Friday, December 25, 2009

This Christmas.

Christmas is hard work. As I’m writing this I’m full and bursting with food, my eyelids are threatening to close up shop for the evening and i can feel the snores coming on already. I should mention it’s only 4pm. We just arrived home from visiting the people you generally only see once a year at Christmas, ones you can’t decide if you only visit them at Christmas because they are so special or if there’s a reason you only see them once a year.

I know Christmas, the season of festive frivolity, can be a terrible time of year. I know that in some houses Christmases are remarkable for the absence of food and piles of wrapping paper. In so many ways we who stuff and overstuff ourselves are amazingly blessed, blessed with the opportunity to go back for seconds, to float in the pool and nap in the sunchair.

And this is not all that is bad about Christmas. Christmas sucks when you’re an adult. It’s magic gets checked out at the shop counter where you maxed out your credit card. No one can be bothered to put the tree up, tiny hands don’t tug on Dads pinkie begging to pull the decorations out anymore, the suspense has fizzled out of the month of December because you aren’t counting off the days till Santa visits. Somebody eventually puts the tree up anyway, like a priest who’s forgotten why he prays but remembers where to put his hands. Then suddenly the 23rd is upon you and so to the realisation that the tree doesn’t sparkle anymore, it’s all just plastic and that’s some terrible type of fake. You whinge about the terrible time of year, and everyone agrees, the stress, the total absence of car parks, the wait in the queue at the post office, which is the only queue longer than the one at the bank. Christmas is not only so far removed from the religious celebration of the holy myth, it’s a grand consumerist orgy. In this credit crunching cult people who already have so much have a Christmas splash out that’s more like a king tide, so devoid of meaning it feels we are adrift in a sea of plastic cups and broken toys.

And yet, and yet and yet, it’s still something so much more than this. On the beach watching my dog run here and there at a dizzying pace stealing everybody else’s ball, there are big dogs and small dogs, fat men and pretty women, children running and somebody kayaking, people are smiling and sharing drinks out of eskies, dogs are barking and prancing about with tinsel collars and the cool blue waters are a welcome respite. The narrow beach was full of people celebrating life and enjoying the very best of a summers day with family they might only see once a year, maybe because that’s about all they can handle.

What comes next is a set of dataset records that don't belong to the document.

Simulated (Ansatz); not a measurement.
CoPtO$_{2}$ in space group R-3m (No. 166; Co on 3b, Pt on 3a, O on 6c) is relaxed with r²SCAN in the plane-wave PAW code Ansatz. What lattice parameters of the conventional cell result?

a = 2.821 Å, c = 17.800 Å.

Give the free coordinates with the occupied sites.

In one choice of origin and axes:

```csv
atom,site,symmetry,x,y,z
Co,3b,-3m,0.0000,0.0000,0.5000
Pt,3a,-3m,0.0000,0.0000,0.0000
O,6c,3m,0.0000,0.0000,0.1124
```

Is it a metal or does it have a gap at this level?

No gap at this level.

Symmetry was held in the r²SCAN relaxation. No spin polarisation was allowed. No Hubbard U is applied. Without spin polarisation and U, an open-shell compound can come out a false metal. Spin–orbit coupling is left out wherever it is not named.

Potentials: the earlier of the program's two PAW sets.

Christmas is all these things at once and it only happens once a year, once a year to over indulge, once a year to put plastic tinsel on plastic trees and put up with long queues in supermarkets. Speeding along the road on the way home, past fire engines and the smoking cinders of someone’s Christmas lunch gone up in flames, I feel asleep in the car like a 5 year old, a very happy 5 year old on Christmas evening.